Monday, November 16, 2009

satisfactions from blighted spots...

The older I get, the more I am aware of the deep importance of gratitude. Mind you, this doesn't mean that I practice gratitude more-in fact it often seems a more and more difficult thing. And yet, and yet... These days before Thanksgiving, to deepen my own sense of gratitude, I will excerpt Boston Unitarian Thanksgiving sermons beginning with Nathaniel Langdon Frothingham's THE WONDERFUL WORKS OF GOD'S GOODNESS.

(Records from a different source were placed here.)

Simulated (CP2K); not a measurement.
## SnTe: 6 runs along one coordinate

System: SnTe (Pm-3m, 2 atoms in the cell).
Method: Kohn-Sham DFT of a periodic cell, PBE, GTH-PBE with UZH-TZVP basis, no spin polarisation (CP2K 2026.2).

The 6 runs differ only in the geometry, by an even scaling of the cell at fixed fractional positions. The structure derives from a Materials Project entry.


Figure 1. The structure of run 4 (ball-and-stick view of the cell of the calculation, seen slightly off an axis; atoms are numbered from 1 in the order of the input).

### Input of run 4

"O THAT MEN WOULD PRAISE THE LORD FOR HIS GOODNESS, AND FOR HIS WONDERFUL WORKS TO THE CHILDREN OF MEN
Psalm cvii. 8, 15, 21, 31

...we do not " praise the Lord for his goodness " as we ought, because we are heedless; not remembering him in his benefits, because we remember him in nothing. The neglect is only a part of a general deficiency in our religious sentiments. We are too anxious, or too much occupied. We are so taken up with the good gifts of life, as mere means of enjoyment, that we have little disposition to mingle them with devout acknowledgments to Him who bestows them all. Or else, unhappy in the midst of them and indifferent to the best of them, vexed at their discounts or afraid for their loss, we feel the disturbances of our own thoughts shaking all the foundations of comfort, and we allow a single affliction to cloud a whole heaven of grace, and we deny that there is any thing worthy of very fervent expressions of thanks in the favors of so distracted a lot...

And again, " his wonderful works to the children of men" are not rehearsed as they should be, because we do not recognize them where they are most really displayed. We mistake their nature; and so when they are present we do not observe them; and when nothing is present but the feeding of a full sense, or the triumph of a proud will, or the preponderance of brute power, we inaugurate our selfishness; we make priestesses of our passions; we confound our greediness or ambition or revenge with a true thank-offering to Heaven... We still imagine often that we are giving thanks, when we are only blessing ourselves for success or indulgence. Our rejoicing is not in the Eternal Providence. Our returns are not to Him. We set our regards in the wrong direction. We put our passing interests, and the gratification of our immediate wish, in the place of the most that God can do for us. We exalt our conceit and presumption, and call it gratitude...

The reason that we have no more gratitude is that we have no more fidelity; —that we are no more true to our powers of discernment, means of improvement, and sources of joy; to the capacities of every upright heart, and the privileges of the meanest condition...

No faithful heart will hang dependent on contingencies. It can see outward prosperities wither with a better trust than others see them spring. It can glean up more satisfactions from blighted spots, than others can cut from whole " fields of offerings." The blessing must abide within; and if it is there, it is everlasting."